The fight had begun between Louis XVI and the Revolution. August 10 was the first blow; death would be the second. On August 10 the people made no claim to passing judgment: in order to defend itself it struck out. It was now going to strike the decisive blow to forever rid itself of the tyrant. “The tyrant must die so the fatherland can live.” Judging Louis XVI meant supposing that he could be innocent, and if Louis XVI was innocent then France was a rebel, it was the Revolution that was a crime. And so, no trial, no act of accusation, no lawyers, no judgment, no new delays, but rather a measure of public security.

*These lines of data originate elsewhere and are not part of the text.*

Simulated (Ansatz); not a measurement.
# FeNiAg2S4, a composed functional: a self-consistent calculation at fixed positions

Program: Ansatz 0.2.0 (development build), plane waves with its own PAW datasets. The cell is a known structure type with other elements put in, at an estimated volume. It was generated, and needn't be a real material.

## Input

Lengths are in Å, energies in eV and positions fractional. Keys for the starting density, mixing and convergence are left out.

What is notable in Robespierre’s thesis is that where the sentence is imposed in advance on the judge there is no judgment, whatever the defense of the accused. After August 10 it was not possible for the Convention to proclaim Louis XVI’s innocence without unleashing the counter-revolution. It was bold, and in a sense noble to proclaim this vital need of the Revolution and not tie up with judicial forms the act that would save liberty and the fatherland.

But this was an idea that was too strong for the hesitant and troubled conscience of France. It lacked the boldness to strike without judgment. It didn’t want to deprive itself of the benefits of Louis XVI’s crimes and, in keeping with the essential forms of justice, it wanted these crimes made known to the nation and the world through a public debate where the accused could make his voice heard. Perhaps Saint-Just’s and Robespierre’s haughty and summary proceedings would have been possible in the immediate aftermath of August 10. The death sentence for Louis XVI would then have appeared to be the consequence of a battle. In December it was too late. Robespierre himself noted the change in mood: “Last August, when the partisans of royalty were in hiding, anyone who would have offered apologies for Louis XVI would have been punished as a traitor. Today he raises his head with impunity.” And Robespierre concluded: “Don’t delay. Don’t waste any more time with hypocritical and timid formalities.”

Marat’s Opinion

But there is no doubt that it was no longer possible to pronounce oneself so summarily without going against public sentiment. M. Ernest Hamel in his “Histoire de Robespierre” wrote in this regard:

“Is it true that at that moment Marat, leaning over to Dubois-Crancé, said to him, ‘with these doctrines we'll do the Republic more harm than all tyrants together?’ This, at least, is what an extremely conscientious historian [Vuillaumé] claimed, though we don’t believe this for three reasons. First, because such scruples seem to us to be essentially contrary to Marat’s genius and habits. Secondly, because Dubois-Crancé, an extremely ambiguous character, deserves no credence. And finally, because they have completely omitted providing us with the least proof of the authenticity of such an allegation.”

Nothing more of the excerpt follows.